When your work is to manage an engineering organization there are few people you could get advice from.  If you are a Director, VP or CTO in a tech company there might be zero to a handful of other people with similar job responsibilities. Almost everyone accumulates a number of mentors or friends throughout their career but those connections fade and sometimes geeks feel weird asking other geeks to “get together and catch up.”

I have come across Enrich ( which is a facilitated peer groups and it helped me get some perspective and advice I don’t think I’d get anywhere else.  This group costs money and my company doesn’t pay for it, so I was fairly resistant to signing up for it at first.  My thoughts were that I am already paying a huge premium for living in San Francisco which has the highest concentration of technology leaders in the world.  I should be able to connect with people and foster those relationships without having to pay someone to organize group dinners for me.  The organic method didn’t work out that well, everyone at Director+ level with 20-200 people working for them has very little time. Folks who are managing engineering organizations at Google, Twitter, AirBnB are rarely at a random meetup and even if they are there it’s hard to find them.  There is no special signal for “people with a 30-60 person organization” and there is a bunch of people who are CTOs at a 10 person startup.

I got plugged into one of the Enrich cohorts about a year ago and it took about three group dinners for folks to warm up to each other.  It was really nice that someone else was dealing with schedules and someone else was in charge of lining up leaders that are in the same phase in their career.  The conversations got seeded with some generally interesting topics of discussion like hiring, diversity, performance management, compensation, distributed teams, but often times the group veered off into its own direction.  It was insightful to hear about how things were being done in big tech companies and some small startups.

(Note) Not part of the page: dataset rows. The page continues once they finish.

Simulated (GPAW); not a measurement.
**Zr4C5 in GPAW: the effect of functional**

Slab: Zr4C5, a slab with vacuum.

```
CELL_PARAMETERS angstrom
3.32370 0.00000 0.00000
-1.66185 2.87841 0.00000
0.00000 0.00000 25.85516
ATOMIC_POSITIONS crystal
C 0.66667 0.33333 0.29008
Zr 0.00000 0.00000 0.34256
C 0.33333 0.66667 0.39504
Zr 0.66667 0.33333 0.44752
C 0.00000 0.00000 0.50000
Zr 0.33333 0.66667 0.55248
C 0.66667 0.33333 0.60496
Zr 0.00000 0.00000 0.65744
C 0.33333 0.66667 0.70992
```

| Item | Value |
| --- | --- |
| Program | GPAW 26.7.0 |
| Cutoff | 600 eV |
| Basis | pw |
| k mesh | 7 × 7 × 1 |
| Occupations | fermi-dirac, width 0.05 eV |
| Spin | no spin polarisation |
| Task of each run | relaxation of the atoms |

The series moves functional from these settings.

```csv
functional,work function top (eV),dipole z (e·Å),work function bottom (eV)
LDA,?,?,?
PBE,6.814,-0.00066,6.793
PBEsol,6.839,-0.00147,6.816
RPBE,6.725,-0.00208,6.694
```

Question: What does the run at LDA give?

Through the year I was able to get ideas about how to manage people who are working for me, manage up and also manage my own career.  The last one is especially hard to get feedback on within your organization.  Questions like “I think I am pretty happy, but I just got called by an executive recruiter at X…” are definitely not something you are going to bounce off the peers in your company.

Some of the folks have been a part of the same cohort for a year now and we have followed each other journey through job changes, re-orgs, mergers and other interesting events.  It’s hard for me to think about how I would have gotten those insights somewhere else.

If you are in a leadership role, software engineering or otherwise, I highly advice you to work on your peer and mentor group.  It’s a long game, but a rewarding one.